How often do you hear someone finish a match and then they begin to complain about something that caused them to lose? Something happened during the match, or there were some conditions on the court that made it “impossible” for them to win, or say they claim. The excuses are many, but just to list a few:
- The lighting was bad
- The ceiling was too low
- The walls are painted a colour which makes seeing the shuttle impossible
- There is wind in the hall
- The floors were slippery
- My racquet is no good
- The shuttles were too fast
- The shuttles were too slow
- My opponent was a hack, his awkward style threw me off
I’m sure you can add to that list, either from excuses you’ve heard, or from excuses you’ve come up with yourself. There’s a funny thing about excuses though, once you deal with one another one pops up to fill it’s place. They are never ending because the problem was not whatever excuse you were coming up with, the problem is the fact that you see the external influences around you as unbeatable obstacles. The reality is whatever harsh conditions you might be dealing with, your opponent is likely dealing with them as well. And even if they weren’t dealing with those circumstances, it doesn’t matter because nobody cares about your excuses. While it might make you feel better about losing, it won’t help you to become a better badminton player.

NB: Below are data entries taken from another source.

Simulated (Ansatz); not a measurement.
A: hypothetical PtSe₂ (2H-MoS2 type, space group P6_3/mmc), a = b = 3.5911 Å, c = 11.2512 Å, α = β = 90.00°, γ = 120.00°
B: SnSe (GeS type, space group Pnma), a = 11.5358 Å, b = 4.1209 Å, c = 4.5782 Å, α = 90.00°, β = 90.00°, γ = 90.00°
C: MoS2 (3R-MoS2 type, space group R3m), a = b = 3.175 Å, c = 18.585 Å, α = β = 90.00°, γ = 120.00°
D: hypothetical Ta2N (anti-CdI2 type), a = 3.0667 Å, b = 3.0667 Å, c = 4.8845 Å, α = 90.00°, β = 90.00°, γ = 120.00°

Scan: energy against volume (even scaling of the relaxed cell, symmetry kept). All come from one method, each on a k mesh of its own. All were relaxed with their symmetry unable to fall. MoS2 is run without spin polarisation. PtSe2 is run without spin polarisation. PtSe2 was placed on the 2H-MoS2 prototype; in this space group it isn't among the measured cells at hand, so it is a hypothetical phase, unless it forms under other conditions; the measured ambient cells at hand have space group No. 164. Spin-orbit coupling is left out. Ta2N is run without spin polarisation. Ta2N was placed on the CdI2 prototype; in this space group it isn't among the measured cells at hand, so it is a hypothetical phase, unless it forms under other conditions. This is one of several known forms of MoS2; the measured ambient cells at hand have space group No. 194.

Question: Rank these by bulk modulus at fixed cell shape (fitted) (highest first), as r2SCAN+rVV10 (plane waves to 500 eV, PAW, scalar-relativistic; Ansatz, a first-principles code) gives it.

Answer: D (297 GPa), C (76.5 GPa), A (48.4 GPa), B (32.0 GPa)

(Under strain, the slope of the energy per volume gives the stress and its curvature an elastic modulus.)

The easy way to get past these conditions that are bothering you is to accept them as just being part of the game, and instead of worrying about them shift your focus to things that you can control. So what do you have direct control over in your badminton game? Let’s look at this from two perspectives, first during game play, and second during practice/training.
During game play the first thing you have control over is the shots that you are hitting. Pay attention to your shot selection and executing the strategy and tactics that you decided you would use. Try not to make improvements upon your game during game play. In other words if you are struggling to improve your cross court net shot, avoid using it too much during game play, save it for practice. Another major thing you have control over during game play is your thought process and your self talk. This is perhaps the most important thing you need to focus on during game play, and what makes the biggest difference between the very best players and us mere mortals. You need to be positive during matches, and you can’t let things like fast shuttles or other issues become excuses.
However, the reality is that during game play there is not a whole lot that is within your control. Most of the hard work has already been done well before this point while you were practicing and training your shots and your body. Once the games begin, all you can do is stay focused on executing what you have practiced so many times before.
This is the time where you have the most control over your badminton game and your ability to succeed. During practice you can work on your shots extensively and refine them to the point that you don’t need to think about your technique when it comes time to actually play. If you find that you make a lot of unforced errors during matches, then you should focus on drills that help you to improve your consistency. If your opponents are killing your net shots because you don’t hit them tight enough, then practice your net shots more. It’s really not that complicated, but it does require you to put in that effort.
Perhaps the biggest area that we neglect is our physical training. Sure playing badminton is fun, and it’s an easier way to maintain our fitness than running or during intense training, but if you want to see better results you have to be fitter. When you are playing a tournament or even just a match in your local club and you start feeling tired, there isn’t much you can do because it’s too late. You should have put that effort in beforehand. If you and I are playing each other and we have equal skills, but I’m much fitter than you, I will win most of the time.
Are you making excuses for yourself? Well stop it! Spend the time before your matches, before your tournaments, and focus on improving the things that you have control over. If you find yourself making excuses the reality is that your opponent was just better on that day, pure and simple. Now go out and kick some butt!